Mine Eyes Have Seen the Glory? (Or, Popping the Agile Cherry)

August 21, 2008

One week ago today a small rag tag team of grizzled,  war-weary .NET programmers huddled before a filthy white board clutching a copy of The Art of Agile Developmentimage  and a stack of dog eared, grease streaked story cards. An un-built, un-specified software system stretched out endlessly before them like a hole in the fabric of time, a  yawning chasm of unknown depth, and on the other side awaited another unspecified, un-built system, and on the other side of that yet another, and another, and another…

Man, I should have been a novelist. I really missed the boat with this programming gig. Anyway, today marks the end of our small team’s bold foray into Agile development, a one week long XP iteration that took us from a blank Visual Studio 2008 solution to an end-to-end Walking Skeleton of our fledgling system complete with a Domain Model, a fully configured infrastructure incorporating an ORM and an IoC, a living service layer exposing a REST API via WCF  which powers an ASP.NET MVC front end utilizing a custom implementation of the ASP.NET Membership Provider to authenticate users against the API rather than a database local to the MVC app. We didn’t have a whiteboard set up in the team room yet, so story cards migrated from one side of the wall to the other, courtesy of the miraculous substance that is scotch tape. Not all of the task cards made the journey, but 90% of them did, and all of the cards directly related to the operation of the walking skeleton were among the survivors. Tomorrow morning we’ll have our retrospective and plan the next iteration.

The verdict? It was pretty amazing, actually. Our team had made a few false starts in the past, attempting to “ease into Agile”, without much success. This time though we decided to go for the gusto, Pair Programming, TDD and all, and while we probably didn’t follow every XP practice down to the last detail, we did a pretty good job of sticking to the program, and I am here to say that it doesn’t take much acclamation time before the benefits of those techniques make themselves felt. Pair Programming in particular I have always viewed with a skeptical eye. My perception of Pair Programming has historically been a lot like my feelings about most reports of paranormal activity: I am willing to acknowledge the logical possibility that they are valid, but deep down I am pretty sure they are full of the old brown and stinky. Well, no more! Our productivity, despite working with technologies and tools none of us have used before in a production environment for each and every tier of the system, was outstanding.

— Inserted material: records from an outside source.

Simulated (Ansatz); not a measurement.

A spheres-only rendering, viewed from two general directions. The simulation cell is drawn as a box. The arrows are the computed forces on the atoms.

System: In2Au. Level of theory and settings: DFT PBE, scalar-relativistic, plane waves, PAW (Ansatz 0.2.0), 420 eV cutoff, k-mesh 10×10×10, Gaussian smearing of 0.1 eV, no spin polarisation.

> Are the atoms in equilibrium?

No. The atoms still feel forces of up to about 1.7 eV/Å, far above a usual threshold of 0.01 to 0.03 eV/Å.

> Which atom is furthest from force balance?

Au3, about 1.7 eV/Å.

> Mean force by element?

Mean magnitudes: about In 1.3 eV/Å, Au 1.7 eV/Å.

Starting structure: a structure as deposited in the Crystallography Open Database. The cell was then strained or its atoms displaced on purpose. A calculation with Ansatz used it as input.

Pair Programming is one of those things that I don’t think can be truly comprehended by reading about it or talking about it, you have to do it to understand how it focuses your attention and keeps you “in the zone” in a way that is almost impossible to achieve by yourself, especially in today’s environment of the social web, with twitter and e-mail and RSS feeds poking at your attention span all day long. The usual distractions lose almost all of their power when you’re collaborating with another person. For that same reason pair programming was a little exhausting the first couple of days; I wasn’t used to that kind of directed effort for extended periods of time.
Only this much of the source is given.